The Financial Services Agency will require banks to take drastic restructuring plans, including changes in top management, if they fall into the red and skip dividends after receiving public funds, according to a draft of guidelines obtained by Kyodo News.

The FSA is preparing to issue the guideline later this month to spur financial improvement among banks because a number of them, including major ones, are expected to fall into the red or forgo dividends for fiscal 2000, which ended March 31, and in the first half of the current fiscal year.

Banks that have received public funds to replenish their depleted capital bases are presumably in the midst of improvement because they had to submit reform plans to the government to get the injections. They are also required to repay the funds with internal reserves and other surplus funds on hand.

Under the proposed guideline, the FSA would not order immediate improvements in management to banks who fall into the red as a result of taking significant loan-loss charges and if they chalk up net business profits as planned, according to the draft obtained Wednesday.

Those banks will be encouraged to promote bad-loan disposal and upgrade their management plans voluntarily to increase retained earnings to repay the funds, the draft says.

But if banks fall into the red for other reasons or fail to pay dividends on preferred shares they issued in exchange for the injections, the FSA would require them to amend their restructuring and management improvement plans, the draft says.

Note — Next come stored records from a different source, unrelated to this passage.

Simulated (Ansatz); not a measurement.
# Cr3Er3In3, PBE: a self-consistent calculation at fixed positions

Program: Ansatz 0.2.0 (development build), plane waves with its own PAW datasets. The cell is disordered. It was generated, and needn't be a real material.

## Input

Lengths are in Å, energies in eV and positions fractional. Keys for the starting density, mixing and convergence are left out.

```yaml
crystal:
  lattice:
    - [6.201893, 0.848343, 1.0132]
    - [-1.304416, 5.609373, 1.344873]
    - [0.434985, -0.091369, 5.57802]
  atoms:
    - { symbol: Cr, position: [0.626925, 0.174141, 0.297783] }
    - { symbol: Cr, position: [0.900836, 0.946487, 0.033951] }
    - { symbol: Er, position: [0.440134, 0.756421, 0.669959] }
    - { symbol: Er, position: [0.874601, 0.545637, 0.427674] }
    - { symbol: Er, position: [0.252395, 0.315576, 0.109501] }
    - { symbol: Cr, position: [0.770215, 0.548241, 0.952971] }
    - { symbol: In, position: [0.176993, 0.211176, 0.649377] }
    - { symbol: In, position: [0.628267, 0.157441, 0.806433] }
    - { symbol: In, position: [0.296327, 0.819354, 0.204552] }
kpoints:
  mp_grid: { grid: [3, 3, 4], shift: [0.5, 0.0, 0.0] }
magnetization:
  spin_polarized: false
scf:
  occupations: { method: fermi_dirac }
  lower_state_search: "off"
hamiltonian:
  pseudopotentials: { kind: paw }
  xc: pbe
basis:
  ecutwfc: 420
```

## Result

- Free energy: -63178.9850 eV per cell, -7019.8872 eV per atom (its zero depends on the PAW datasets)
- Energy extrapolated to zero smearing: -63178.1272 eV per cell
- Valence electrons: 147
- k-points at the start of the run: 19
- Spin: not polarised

If those banks fail to present new restructuring plans acceptable to the FSA, the government would exercise its voting rights at a shareholders’ meeting to force operational reforms and changes in top management.

The FSA would also not permit repayment of the funds to be delayed, the draft says. A number of major banks, including Daiwa Bank and Asahi Bank, have already announced plans to close their books in the red for fiscal 2000 as a result of stepped-up loan disposal.

The banks are already working on new restructuring plans to abide by the expected FSA guideline.